How's the 'integer lattice' or the 'direct sum' of $\mathbb{Z} \oplus \mathbb{Z}$ not a Free group?

Question

My question is about the direct sum $\mathbb{Z} \oplus \mathbb{Z}$ which is a Free Abelian group and not a free group.

The the integer lattice, or what I think is the direct sum $\mathbb{Z} \oplus \mathbb{Z}$, is known as a Free Abelian group which can have basis such as $e_{1} = (1,0), e_{2} = (0,1)$. You can check exactly what I've read here: https://en.wikipedia.org/wiki/Free_abelian_group#Integers_and_lattices

The integers $\mathbb{Z}$ are a free group with one generator and thus are a free Abelian group, yet groups that comprise of two generators are not Abelian. And again you can check what I've read here https://en.wikipedia.org/wiki/Free_group#Examples

Why is the integer lattice not also a free group with two generators $\{(1,0), (0,1)\}$ that is Abelian and with elements of the type $e_{1}^{4}e_{2}^{5}$ that equal elements such as $4e_{1}+5e_{2}$ of a Free Abelian group?

Answer 1

Free as in free groups means there are no relations. So a free group on two generators $a,b$ contains arbitrary words with the letters $a, b, a^{-1}, b^{-1}$ that do not contain $aa^{-1}, a^{-1}a, bb^{-1}, b^{-1}b$.

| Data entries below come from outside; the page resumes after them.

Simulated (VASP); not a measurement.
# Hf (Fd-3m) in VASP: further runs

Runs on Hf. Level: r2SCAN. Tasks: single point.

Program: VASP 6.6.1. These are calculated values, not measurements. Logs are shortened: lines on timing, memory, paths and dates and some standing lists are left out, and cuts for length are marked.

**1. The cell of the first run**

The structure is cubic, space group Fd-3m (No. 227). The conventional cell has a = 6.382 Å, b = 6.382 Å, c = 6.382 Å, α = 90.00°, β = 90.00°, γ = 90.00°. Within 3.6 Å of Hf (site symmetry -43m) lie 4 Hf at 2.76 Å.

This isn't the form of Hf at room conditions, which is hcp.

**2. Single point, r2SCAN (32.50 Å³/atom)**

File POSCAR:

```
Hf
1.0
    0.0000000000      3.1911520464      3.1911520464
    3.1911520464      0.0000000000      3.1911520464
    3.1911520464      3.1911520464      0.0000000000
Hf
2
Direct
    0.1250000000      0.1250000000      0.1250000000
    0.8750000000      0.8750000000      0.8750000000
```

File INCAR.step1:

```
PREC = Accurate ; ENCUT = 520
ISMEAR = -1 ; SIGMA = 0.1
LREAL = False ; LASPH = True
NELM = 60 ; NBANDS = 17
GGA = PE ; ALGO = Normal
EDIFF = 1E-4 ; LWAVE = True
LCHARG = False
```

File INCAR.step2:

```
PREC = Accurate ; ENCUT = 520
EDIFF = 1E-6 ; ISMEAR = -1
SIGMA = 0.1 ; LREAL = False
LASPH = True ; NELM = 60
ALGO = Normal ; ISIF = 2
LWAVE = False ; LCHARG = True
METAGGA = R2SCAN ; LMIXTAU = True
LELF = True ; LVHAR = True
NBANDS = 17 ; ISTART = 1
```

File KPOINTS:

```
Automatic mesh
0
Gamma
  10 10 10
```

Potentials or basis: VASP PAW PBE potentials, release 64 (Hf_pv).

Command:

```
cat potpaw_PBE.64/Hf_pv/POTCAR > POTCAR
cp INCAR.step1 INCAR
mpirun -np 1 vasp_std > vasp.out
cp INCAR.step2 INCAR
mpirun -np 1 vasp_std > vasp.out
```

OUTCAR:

A free abelian group on $a,b$, however, always has the relation $ab=ba$, which is a relation not occurring in a free group. The two notions free and free abelian only coincide for free (abelian) groups with a single generator.

The concept of freeness comes from somewhere deeper: groups form a category. You can assign to a group its underlying bare set, that’s the forgetful functor. By definition, a free functor is a left adjoint to the forgetful functor, which for groups turns out to be the above construction. For abelian groups, however, the left adjoins to the (same) forgetful functor looks different; it’s precisely the free abelian group.

Answer 2

Not a free group due to commutativity.

Answer 3

In a group with a single generator, it is easy to see that this is abelian. A relation on such a group would be $a^n=1$ where $1$ is the identity, and such a relation renders the group finite.

In the case of two or more generators, the relation $xy=yx$ does not necessarily hold. If we wish to force it to hold we have to specify it as a relation in the definition of the group, and since it is not a trivial relation, the group which arises cannot be free - a free group is subject to no non-trivial relations.

A free abelian group is one whose only relations ensure that the generators commute (and hence that all the elements commute). The word "free" is still used, but it is a different idea. A free abelian group is "torsion free" because it has no elements except the identity of finite order.

Answer 4

The presentation for $\mathbb{Z}\oplus\mathbb{Z}$ is $$\langle a,b\ |\ aba^{-1}b^{-1}\rangle,$$ where the $aba^{-1}b^{-1}$ term is there to guarantee commutativity. (It is, however, a free abelian group on two generators. But that's a definition thing.)